API Incident: /login outage

Incident Report for WattTime API

Postmortem

Start: 2026-04-29 22:24 UTC

End: 2026-04-29 22:48 UTC

Endpoints: All (due to /login outage)

Impact: API requests failed ~100% due to authentication outage.

Cause: Data processing jobs caused out-of-memory events, which in turn blocked a distributed cache that serves authentication. All logins were unsuccessful due to the blocked cache. 

Fix: Internal, automatic notifications informed the team at the time of the incident. We recovered by downscaling the authentication service to avoid the distributed cache. We then removed the use of a distributed cache.

Prevention: We configured our data jobs to prevent memory issues by both right-sizing them and setting default memory requests.

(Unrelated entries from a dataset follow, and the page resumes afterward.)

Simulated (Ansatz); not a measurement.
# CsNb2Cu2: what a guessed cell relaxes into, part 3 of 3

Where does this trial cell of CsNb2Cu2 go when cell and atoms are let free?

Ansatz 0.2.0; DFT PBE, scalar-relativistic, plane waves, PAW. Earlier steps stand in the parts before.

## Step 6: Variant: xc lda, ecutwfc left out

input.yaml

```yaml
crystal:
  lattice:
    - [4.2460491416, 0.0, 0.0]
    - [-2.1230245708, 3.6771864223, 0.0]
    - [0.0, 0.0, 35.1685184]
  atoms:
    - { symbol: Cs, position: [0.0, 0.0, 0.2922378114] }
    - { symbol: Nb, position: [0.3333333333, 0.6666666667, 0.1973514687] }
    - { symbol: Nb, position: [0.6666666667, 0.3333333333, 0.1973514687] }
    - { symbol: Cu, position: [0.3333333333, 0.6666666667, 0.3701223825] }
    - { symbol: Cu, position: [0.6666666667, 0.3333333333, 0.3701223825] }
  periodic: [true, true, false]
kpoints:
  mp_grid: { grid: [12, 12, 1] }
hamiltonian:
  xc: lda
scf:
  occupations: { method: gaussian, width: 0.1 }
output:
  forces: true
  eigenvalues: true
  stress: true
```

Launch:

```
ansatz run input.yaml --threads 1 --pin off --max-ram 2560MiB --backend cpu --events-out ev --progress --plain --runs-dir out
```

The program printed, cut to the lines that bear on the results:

Posted May 14, 2026 - 13:11 PDT

Resolved

We've confirmed the /login endpoint and all other endpoints are operating normally, and we are continuing to monitor the API closely.
Our post-mortem investigation will seek to prevent recurrence.
We will provide more details in the incident post-mortem in the coming days.
Posted Apr 29, 2026 - 16:26 PDT

Monitoring

We implemented a fix, and the API seems to have recovered.
Monitoring shows /login is UP as of Apr 29, 2026 22:48:02 (UTC), after 19 minutes 2 seconds of being DOWN.
We are monitoring for additional issues as we continue investigating to confirm that the root cause has been addressed.
We'll provide another update within one hour.
Posted Apr 29, 2026 - 15:58 PDT

Identified

We saw increased errors on the /login endpoint
This started at approximately 22:29 UTC.
An initial fix seems to have restored /login, but we are still looking to understand the issue and ensure they are stable.
We'll provide another update within 30 minutes.
Posted Apr 29, 2026 - 15:56 PDT

Investigating

We've observed an increase in errors from the API.
We are investigating further and will provide an update within 30 minutes.
Posted Apr 29, 2026 - 15:35 PDT
This incident affected: WattTime API.